The Pollock-Krasner House and Study Center in Springs is having a "friendship circle" season. First up was Terence Netter, a friend of Lee Krasner's whose work was shown through the end of July. Currently, it is one of Jackson Pollock's earliest friends, Harold Lehman, whose paintings hang on the Pollock-Krasner walls.
It may be jarring to see so much figurative work in a setting that usually holds more nonobjective paintings and drawings. The art in this show, "Harold Lehman: The Nineteen Thirties," is focused on that era and some of the preparatory studies he made for a mural that no longer exists. "Man's Daily Bread" was painted for the mess hall in the Men's House of Detention at Rikers Island between 1937 and 1938.
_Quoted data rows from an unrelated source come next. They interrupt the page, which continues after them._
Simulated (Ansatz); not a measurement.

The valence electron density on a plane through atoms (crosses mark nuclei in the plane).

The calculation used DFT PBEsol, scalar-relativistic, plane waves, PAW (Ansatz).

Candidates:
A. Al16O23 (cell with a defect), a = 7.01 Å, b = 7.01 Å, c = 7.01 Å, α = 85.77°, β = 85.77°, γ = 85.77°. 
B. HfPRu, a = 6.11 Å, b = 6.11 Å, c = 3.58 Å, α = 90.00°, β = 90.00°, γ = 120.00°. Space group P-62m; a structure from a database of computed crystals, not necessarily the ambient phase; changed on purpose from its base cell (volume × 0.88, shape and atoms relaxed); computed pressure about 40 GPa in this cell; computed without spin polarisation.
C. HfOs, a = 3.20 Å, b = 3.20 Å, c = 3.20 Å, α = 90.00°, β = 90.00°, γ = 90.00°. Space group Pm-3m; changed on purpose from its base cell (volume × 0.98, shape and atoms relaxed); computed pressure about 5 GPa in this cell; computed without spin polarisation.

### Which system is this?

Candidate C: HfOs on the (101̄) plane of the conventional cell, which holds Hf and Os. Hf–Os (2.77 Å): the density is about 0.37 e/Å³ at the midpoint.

It was designed for a jail, a way station between release or prison, and was meant to be uplifting and edifying for the men, who saw it during meals three times a day. The themes were home, family, hard work, and sustenance. Workers were shown harvesting and processing the materials for a loaf of bread that sits at the center of the mural, placed on a table around which a family has gathered.
Like altarpieces and chapel decorations that illustrated biblical stories from centuries past, there is a similar intent and moral framework implied, a nondenominational call to our better selves that still has some resonance, even if only in a nostalgic, dawn of the "Greatest Generation" kind of way.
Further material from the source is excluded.